Dr Stewart Ledgard is a principal scientist at AgResearch. He specialises in agricultural Life Cycle Assessment (LCA) and on-farm nitrogen cycling and nutrient losses. He is based at our Ruakura Research Centre in Hamilton. 

Thought leadership - Scientist Profile

With 4000 mm of rain pelting down a year and livestock sinking up to their knees in mud, South Westland offers a challenging environment for farming. 

But farming there is not everyone’s cup of tea, including for former local Stewart Ledgard. 

I was originally from a dairy farm in Hari Hari. I suppose for quite awhile, including when I was at Lincoln College, I always had farming aspirations as opposed to research aspirations. 

It was certainly one of the options, although I was never that fussed on the wet-feet element of the Coast. 

Instead, as a soil scientist, he has been in the vanguard of the environmental movement to improve farm performance in New Zealand. His research has been particularly instrumental in the development of the Life Cycle Assessment (LCA) tool, which analyses the use of resources and quantifies the emissions of a product or system. 

By considering all the contributing factors that go into making a productall of the inputs including, for example, their production, transport and use, and how it affects the environment its carbon footprint can be calculated. 
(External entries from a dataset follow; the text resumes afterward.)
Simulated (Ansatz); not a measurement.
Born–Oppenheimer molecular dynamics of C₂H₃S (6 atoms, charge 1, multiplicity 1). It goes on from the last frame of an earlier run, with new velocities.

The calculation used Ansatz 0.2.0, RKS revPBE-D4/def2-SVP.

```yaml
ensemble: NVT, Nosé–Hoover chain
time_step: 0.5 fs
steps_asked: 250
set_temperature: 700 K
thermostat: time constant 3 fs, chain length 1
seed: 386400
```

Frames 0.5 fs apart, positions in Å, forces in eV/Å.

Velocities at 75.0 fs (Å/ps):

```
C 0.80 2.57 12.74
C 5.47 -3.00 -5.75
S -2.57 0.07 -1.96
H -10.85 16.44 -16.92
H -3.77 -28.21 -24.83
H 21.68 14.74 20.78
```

Before all that, though, Stewart was at Lincoln, studying under the enigmatic Professor T W Walker. 

There were some great people there, who were very inspirational. Prof Walker was quite a known character, quite applied in terms of the research side and in thinking of things in a practical way. 

After graduating with his B.AgSci with first-class honours in 1978, Stewart went to work as a scientist at Ruakura, where he still is some 45 years later. In those days, it was part of the Ministry of Agriculture and Fisheries (MAF) research division. 

A few years later he crossed the Tasman to study toward a PhD with CSIRO and at the Australian National University (ANU) in Canberra, knowing he wanted to focus on soils and nutrients. 

“They were the world-leading group at that time in terms of legumes and nitrogen fixation, as well as the role of fixed nitrogen to agricultural systems. 

He was awarded his PhD in 1984 and, bonded to MAF, returned to Ruakura at a time when New Zealand was building its first nitrogen-fertiliser manufacturing plant, one of National prime minister Robert Muldoon’s “Think Big” projects. 

Nitrogen cycling in agricultural systems

The role of nitrogen fertiliser for agriculture was in its quite early days and was being tested and understood. I was heavily involved in that area, more from the agronomy and production side of things rather than where I’ve moved in more recent years into the environmental side of it. 

“We were concerned with the timing of its use and how best to fit it into farm systems to get the best responses and the best animal production gains from its use. 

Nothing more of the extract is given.